The first Aeroplane was developed by an Indian scientist, Shivkar Bapuji Talpade, eight years before Orville Weight and Wilbur Wright did.
We are all taught in our text books that the first Aeroplane was invented by the Wright Brothers in the USA. In 1903-04, they displayed flying a plane in the air and quickly acquired the patent for inventing this marvel. Is that all? Perhaps not! — writes Indian researcher Mrityunjay Chaubey in the article for Defence News.

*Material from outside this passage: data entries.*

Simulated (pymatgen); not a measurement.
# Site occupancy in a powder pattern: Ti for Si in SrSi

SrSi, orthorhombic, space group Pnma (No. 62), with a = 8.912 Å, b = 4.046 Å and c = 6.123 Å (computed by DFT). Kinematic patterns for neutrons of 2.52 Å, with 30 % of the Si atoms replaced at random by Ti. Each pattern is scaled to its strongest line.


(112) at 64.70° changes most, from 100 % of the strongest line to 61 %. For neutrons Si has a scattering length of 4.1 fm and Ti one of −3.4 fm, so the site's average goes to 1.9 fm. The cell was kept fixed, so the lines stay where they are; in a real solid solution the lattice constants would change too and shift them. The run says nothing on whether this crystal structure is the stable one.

Interestingly the first Aeroplane was developed by an Indian scientist, Shivkar Bapuji Talpade, eight years before Orville Weight and Wilbur Wright did. The siblings developed flight on the very same concept as Talpade used for inventing his flying machine. It is irrefutable that they claimed to invent the first flight in the age completely dominated by a handful countries. The rest of world was made to listen to the words they would utter. But today everything has changed. The twenty first century is the era of the Internet where everyone has a global platform to get his/her voice heard. No more monopoly. Here we are about to discuss how the siblings came across the idea of inventing the aircraft and who they were.

It is astonishing to know that the siblings, once who worked at a certain printing press, invented the first aircraft on 17 December, 1903. Surprisingly, the Wright Brothers were just high-school dropouts. Though, they set up their own printing press by 1889 and converted it to a daily 'The Evening Item' in April 1890. They expanded their printing business and earned a handsome amount from the business. Forget aircraft, they still had no experience of anything regarding science. It was March 1896, when they acquired the idea of such an invention through some news articles which dealt with this breathtaking invention of Mr. Talpade. Did it help them invent the flight? No, as they did not have the method yet.

Here in india, following the success of Mr Talpade, Ralli Brothers Company of England reached out to him offering monetary assistance. The company asked him to hand over the drawings of the plane as well as the concept and it offered him financial help instead. According to the residents of Chira Bajar, whose forefathers witnessed the invention of Talpade, the company told him that it was impressed by his work and it wanted to expand the technology for human welfare. It further promised him to give the credit for his invention. After the agreement, he gave the documents to it. The company went back to London and never returned. From the Ralli Brothers the concept went all the way to Wright Brothers who were lacking the method yet. The two brothers, without any qualification and knowledge of science, successfully invented the first aeroplane or at least they successfully claimed on the invention.

The issue came to light when Mr Anand Bodas, a retired pilot captain, said addressing a conference that the first aircraft was invented years before. Though some of them disagreed. Furthermore, on August 19, 2011, Eric Goldschein and Robert Johnson wrote up an article in 'The Business Insiders' dealing with top ten inventions which were attributed to someone who didn't create them. Among these ten inventions was the invention of Airplane. Clearly, Eric and Robert implied that the Wright Brothers took the credit by unfair means.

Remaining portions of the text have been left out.